Chairman Emeritus Reconnect 17 – Mindset Issues of Electricity Sector

My dear young friends,

Once a non-technical colleague of mine in NHPC asked me an innocent question. He said “if I switch off the bulb during my lunch time, how does it help? The electricity has already been generated and traveled to my doorstep. Can it be degenerated? How does it save the resource-water or coal responsible for generation?” I realized that day that electricity is an extremely complex product being utilized by common man. Neither its technicalities nor its economics are easy to understand by the consumers and other stakeholders.

There is a notion in public mind that solar electricity is expensive. Yes, if you think of a 50 MW plant supplying to a city but if you think of a 50 KW plant supplying to a small village it breaks even with other sources like gas/diesel. And if you talk about a 50 W installation for a hut, it works out to be the cheapest version. Therefore Solar is expensive for the rich but most economical for the poor. 

As Director (Technical) REC, once I was addressing a meeting of Chairmen, SEBs. I was questioning and criticizing them for locating electrical sub-stations non-optimally. After listening to me for a while, Chairman of one of the largest Electricity Boards stood up and said “We don’t decide the location of the sub-stations. Each 33 KV sub-station is decided by the local MLA and 132 KV sub-station by the local MP”. Imagine more than Rs 60,000 Cr. is being pumped into the Indian grid system from the central Govt. under APDRP & R-APDRP programs for rectifying and re-configuring the network to reduce the ill effects of sub-stations located off the load centers.

Once I was sitting with the MD of West Bengal Power Development Corporation during evening time. Looking at the ‘Frequency Watch’ in his office, I told him how lucky he was to have frequency very close to 50 Hz. He said “Please wait for an hour or so, you will see a rising surge in this frequency as soon as NTPC’s Super Thermal Plants start pumping power with no sensitivity to grid frequency, since they have to bag Gold Medals for their high PLF. My small generators cannot withstand that high frequency and break down due to higher centrifugal forces on the LP side.” They get the Gold Medals and we incur huge losses, he said.
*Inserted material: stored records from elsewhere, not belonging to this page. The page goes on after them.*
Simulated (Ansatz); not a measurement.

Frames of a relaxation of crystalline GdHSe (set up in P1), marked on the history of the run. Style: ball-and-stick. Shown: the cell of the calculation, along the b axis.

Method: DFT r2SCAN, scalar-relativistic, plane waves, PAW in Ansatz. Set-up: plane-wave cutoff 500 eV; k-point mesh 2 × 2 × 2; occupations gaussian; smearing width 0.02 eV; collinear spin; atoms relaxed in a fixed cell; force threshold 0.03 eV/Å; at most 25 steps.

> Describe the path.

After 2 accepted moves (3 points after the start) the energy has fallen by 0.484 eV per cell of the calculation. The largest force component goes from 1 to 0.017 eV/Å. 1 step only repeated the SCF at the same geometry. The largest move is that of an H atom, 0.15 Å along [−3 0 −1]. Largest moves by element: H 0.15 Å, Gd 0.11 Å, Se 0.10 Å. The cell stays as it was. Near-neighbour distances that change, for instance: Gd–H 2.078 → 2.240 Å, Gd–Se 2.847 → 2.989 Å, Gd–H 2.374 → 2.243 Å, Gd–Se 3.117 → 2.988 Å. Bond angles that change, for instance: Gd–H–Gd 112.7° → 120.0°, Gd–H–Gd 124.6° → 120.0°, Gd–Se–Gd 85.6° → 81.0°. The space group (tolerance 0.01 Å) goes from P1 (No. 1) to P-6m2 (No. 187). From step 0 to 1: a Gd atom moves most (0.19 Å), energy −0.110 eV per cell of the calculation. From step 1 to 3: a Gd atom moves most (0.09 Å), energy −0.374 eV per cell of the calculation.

Once I visited the control room of Scandinavian Power Pool (100,000 MW) in Stockholm.  I observed a typical wall clock there with a single arm, hardly having moved from its zero position. On enquiry I came to know that it was showing the guilt accumulated in last 24-hours of frequency supply variation. In our country we don’t have guilt watches or “Guilt” itself. In the rural end of supply the voltage levels being alarmingly low, the agricultural pump-sets draw higher current and in the process get burnt up, incurring huge expenditure on their repairs.

What we see in India today is insensitivity towards customers/ consumers of electricity. Once we were conducting a program on “Six sigma for power distribution” in a large Power Distribution Company. At the end of the Program, head of a distribution zone shot a question. “Why six sigma in power distribution?” Though it is a quality tool by which we can analyze a pain area of our business and improve upon it to make more profit, he said. He went on further to say why should his company make more profit when Govt. regulations mandate only 16% return on investment by the company.

I was stunned. I asked him what stops him from making more profit and passing it on to the customer. “Customer was not only out of focus but was out of sight”. For instance in Delhi the two private sector companies claim to have reduced the AT&C losses (including theft) from nearly 50% to 15%. If this benefit is passed on to the customers, their energy bills are bound to reduce.

A shocking question was posed to me on another occasion after concluding a Program on “Energy Conservation” for a Power Distribution Company again. “Why should we promote energy conservation, when we are in energy supply business? Let the consumers waste energy. Every extra unit we supply, we have a profit margin in it. An interesting question emerging out of perceptional perversion and lack of values and consciousness…..!

I had to make an effort answering the above question. I said firstly there should be no worry as a hardcore businessman, as for any unit saved there is a queue waiting for new connections which is a profit making proposition. The argument fitted well in the conversant 1st orbit of intellectual logic. Secondly I asked them whether they would like to supply energy in energy surplus/ wasting area or energy starved area? I gave them an example. In Hawaii sugar industries at the receptions, one is offered sugar as well as sugar-free crystals along with the tea. Once I asked them as to why they offer ‘sugar-free’ as sugar producers, their reply was “we don’t produce sugar for sugar-surplus people”. Similarly as responsible energy producers and suppliers good businessmen should have a clear preference for energy-starved area vis-a-vis energy-surplus or energy-wasting area. This was the 2nd orbit of emotional intelligence.

Finally taking them to the 3rd orbit of social and spiritual consciousness, I said that after 10 years, even if the supply equals demand, for every unit saved there will be a saving of 1 kg of coal (conserving it for the future generations); 1 kg of CO2, 0.4 kg of ash, 6 gm of Nitrous Oxide and 1 gm of Sulphur-di-oxide (causing pollution for the present generation) !!

There is so much of hype about “Smart Grid” but no one knows where it exists in India. If every Circle/ City distribution could have just declared its peak hours and the differential tariff, displaying it on the internet and insisted for a timer in the consumers’ meters; the load curves would have flattened meeting the first and foremost obligation of a Smart Grid. What is perhaps required is implementation mindset !

Wish you all a very happy and enlightening Diwali!

Satyamev Jayate !!!

Best wishes and Regards,

Dr. B.S.K.Naidu

M.Tech., Ph.D., CBI Scholar, D.Engg.(Calif), FNAE
Hon.D.WRE (ranked amongst 30-most eminent scientists in the world)
Chairman Emeritus, Great Lakes, Gurgaon, NCR, New Delhi, INDIA
Former Director General (NPTI & CPRI / REL), Ex-Director (REC)/ Executive Director (IREDA)

No job is small or big, the way in which you do, makes it small or big (c)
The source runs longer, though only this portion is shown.